Several analysts think Bitcoin will see a major parabolic uptrend after the next halving in April 2024.
Analyst firm Rekt Capital recently posited a theory outlining the “five phases” of Bitcoin halving. The first phase, the pre-halving period, is marked by potentially lucrative investment returns following any major price drops. According to the analyst, we are currently in this phase, as BTC is constantly fluctuating between $40,000 and $44,000 following its more than 10% surge in November.
As the halving nears, a pre-halving rally is expected, driven by investors looking to capitalize on the hype. However, this is often followed by a pre-halving retrace, as seen in 2016 and 2020, with 38% and 20% dips, respectively. During the post-halving period, a re-accumulation phase sets in, characterized by investor impatience and boredom. The culmination is a parabolic uptrend, propelling Bitcoin to new all-time highs.
Head of the Blockware analysts’ team, Mitchell, challenges the common belief that the halving’s impact diminishes over time. He recently argued that the diminishing new supply percentage doesn’t consider the decreasing available supply due to Bitcoin holders.
Additionally, he emphasized the importance of price determination at the margin and predicted a massive demand influx as Bitcoin reaches its parabolic adoption phase, tapping into global wealth and savings.
Adding to these insights, Scott Melker, known as the Wolf of All Streets, aligns with Standard Chartered Bank’s forecast of Bitcoin hitting $100,000 by the end of 2024. Key drivers for this prediction include the expected approval of U.S.-based spot Bitcoin ETFs and the halving event itself.

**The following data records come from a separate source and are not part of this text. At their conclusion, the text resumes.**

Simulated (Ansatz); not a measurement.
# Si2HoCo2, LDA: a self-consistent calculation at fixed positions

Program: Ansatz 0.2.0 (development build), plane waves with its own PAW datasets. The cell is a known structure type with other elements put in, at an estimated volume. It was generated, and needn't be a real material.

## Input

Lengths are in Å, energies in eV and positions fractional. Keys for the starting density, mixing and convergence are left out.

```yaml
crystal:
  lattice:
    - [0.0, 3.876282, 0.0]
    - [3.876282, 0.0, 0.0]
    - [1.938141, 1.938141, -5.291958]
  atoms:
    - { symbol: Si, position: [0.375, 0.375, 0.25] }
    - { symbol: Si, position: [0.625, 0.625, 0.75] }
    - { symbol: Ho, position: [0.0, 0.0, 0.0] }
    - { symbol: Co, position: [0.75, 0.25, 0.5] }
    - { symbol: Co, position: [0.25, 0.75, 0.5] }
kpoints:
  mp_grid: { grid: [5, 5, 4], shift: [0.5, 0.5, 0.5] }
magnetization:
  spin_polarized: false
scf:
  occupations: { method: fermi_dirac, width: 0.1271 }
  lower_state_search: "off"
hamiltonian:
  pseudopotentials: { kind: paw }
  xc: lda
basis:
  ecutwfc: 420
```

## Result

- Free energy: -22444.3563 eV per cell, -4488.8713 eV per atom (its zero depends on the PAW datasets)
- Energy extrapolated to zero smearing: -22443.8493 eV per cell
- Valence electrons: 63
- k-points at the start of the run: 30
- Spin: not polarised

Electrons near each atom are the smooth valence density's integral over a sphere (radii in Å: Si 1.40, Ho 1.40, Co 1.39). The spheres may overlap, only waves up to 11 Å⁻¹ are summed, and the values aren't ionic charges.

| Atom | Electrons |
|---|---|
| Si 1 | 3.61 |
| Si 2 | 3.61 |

These ETFs, potentially including Bitcoin and Ethereum, are anticipated to attract significant institutional investment. The bank also notes Bitcoin’s growing market dominance, fueling optimism for a quicker price increase.
Disclaimer: This article is for informational purposes only and does not constitute financial or investment advice. Always conduct your research and due diligence, or consult a financial advisor before making investment decisions.